EX-99.(A)(1)(F) 7 d503762dex99a1f.htm SUMMARY ADVERTISEMENT Summary Advertisement

Exhibit (a)(1)(F)

This announcement is neither an offer to purchase nor a solicitation of an offer to sell shares of Vicor Corporation common stock. The Offer (as defined below) is made solely by the Offer to Purchase dated March 21, 2013, and the related Letter of Transmittal, as they may be amended or supplemented from time to time. The Offer is not being made to, nor will tenders be accepted from or on behalf of, holders of shares of Vicor Corporation common stock in any jurisdiction in which the making or acceptance of offers to sell shares would not be in compliance with the laws of that jurisdiction. In any jurisdiction in which the securities, blue sky or other laws require the Offer to be made by a licensed broker or dealer, the Offer shall be deemed to be made on behalf of Vicor Corporation by one or more registered brokers or dealers licensed under the laws of that jurisdiction.

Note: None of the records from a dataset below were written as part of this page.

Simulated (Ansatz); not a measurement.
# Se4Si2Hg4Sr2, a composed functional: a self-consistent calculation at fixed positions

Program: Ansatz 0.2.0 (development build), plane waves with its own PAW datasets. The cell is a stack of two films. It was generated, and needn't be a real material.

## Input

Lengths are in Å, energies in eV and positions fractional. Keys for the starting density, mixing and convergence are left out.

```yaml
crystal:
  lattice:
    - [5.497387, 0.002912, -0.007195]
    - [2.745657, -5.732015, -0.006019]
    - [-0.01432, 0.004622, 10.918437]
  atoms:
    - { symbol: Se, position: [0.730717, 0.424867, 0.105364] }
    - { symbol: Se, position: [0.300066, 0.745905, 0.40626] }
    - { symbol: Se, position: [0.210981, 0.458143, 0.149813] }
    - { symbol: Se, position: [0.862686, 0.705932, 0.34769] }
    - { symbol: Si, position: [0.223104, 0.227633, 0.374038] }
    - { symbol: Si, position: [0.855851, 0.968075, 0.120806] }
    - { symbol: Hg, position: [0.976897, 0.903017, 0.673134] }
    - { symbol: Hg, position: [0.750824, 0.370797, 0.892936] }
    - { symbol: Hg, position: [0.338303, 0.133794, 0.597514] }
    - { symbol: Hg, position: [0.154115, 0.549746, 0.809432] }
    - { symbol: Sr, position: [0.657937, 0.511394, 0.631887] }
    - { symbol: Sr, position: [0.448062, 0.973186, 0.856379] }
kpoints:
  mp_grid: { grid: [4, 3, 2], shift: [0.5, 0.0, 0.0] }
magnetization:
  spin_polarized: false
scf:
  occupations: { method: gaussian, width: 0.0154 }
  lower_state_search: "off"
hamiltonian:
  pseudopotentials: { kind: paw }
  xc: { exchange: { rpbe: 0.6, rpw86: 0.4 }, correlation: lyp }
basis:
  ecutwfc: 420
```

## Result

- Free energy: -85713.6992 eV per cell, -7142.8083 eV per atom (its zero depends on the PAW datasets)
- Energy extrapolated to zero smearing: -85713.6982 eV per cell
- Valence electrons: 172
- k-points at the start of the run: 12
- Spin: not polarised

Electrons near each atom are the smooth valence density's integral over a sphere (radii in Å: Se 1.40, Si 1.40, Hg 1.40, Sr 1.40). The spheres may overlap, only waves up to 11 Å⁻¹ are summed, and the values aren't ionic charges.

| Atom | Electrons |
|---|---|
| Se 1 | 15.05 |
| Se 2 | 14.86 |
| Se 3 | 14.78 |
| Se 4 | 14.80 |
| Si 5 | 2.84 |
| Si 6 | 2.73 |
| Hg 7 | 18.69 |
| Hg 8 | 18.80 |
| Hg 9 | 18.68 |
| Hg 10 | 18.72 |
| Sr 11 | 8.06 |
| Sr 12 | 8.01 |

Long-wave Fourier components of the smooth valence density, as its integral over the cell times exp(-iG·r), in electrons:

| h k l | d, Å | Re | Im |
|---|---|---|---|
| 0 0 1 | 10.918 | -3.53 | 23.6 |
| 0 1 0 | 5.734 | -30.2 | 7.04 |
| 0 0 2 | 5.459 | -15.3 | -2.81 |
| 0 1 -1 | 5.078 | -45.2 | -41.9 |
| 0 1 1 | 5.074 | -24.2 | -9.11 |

Notice of Offer to Purchase for Cash

by

Vicor Corporation

of

Shares of its Common Stock for an Aggregate Purchase Price of $10 Million,

Up to a Maximum of 2,500,000 Shares, at a Per Share Purchase Price Not Less Than

$4.00 Per Share Nor Greater Than $5.00 Per Share in a Modified Dutch Auction

Vicor Corporation, a Delaware corporation (“Vicor” or the “Company”), is offering to purchase shares of its common stock, $0.01 par value per share (the “Common Shares”) with an aggregate purchase price of $10 million (the “Offer”), or such lesser amount of Common Shares as are properly tendered and not properly withdrawn, upon the terms and subject to the conditions set forth in the Offer to Purchase, dated March 21, 2013 (the “Offer to Purchase”), and in the related Letter of Transmittal, as they may be amended or supplemented from time to time.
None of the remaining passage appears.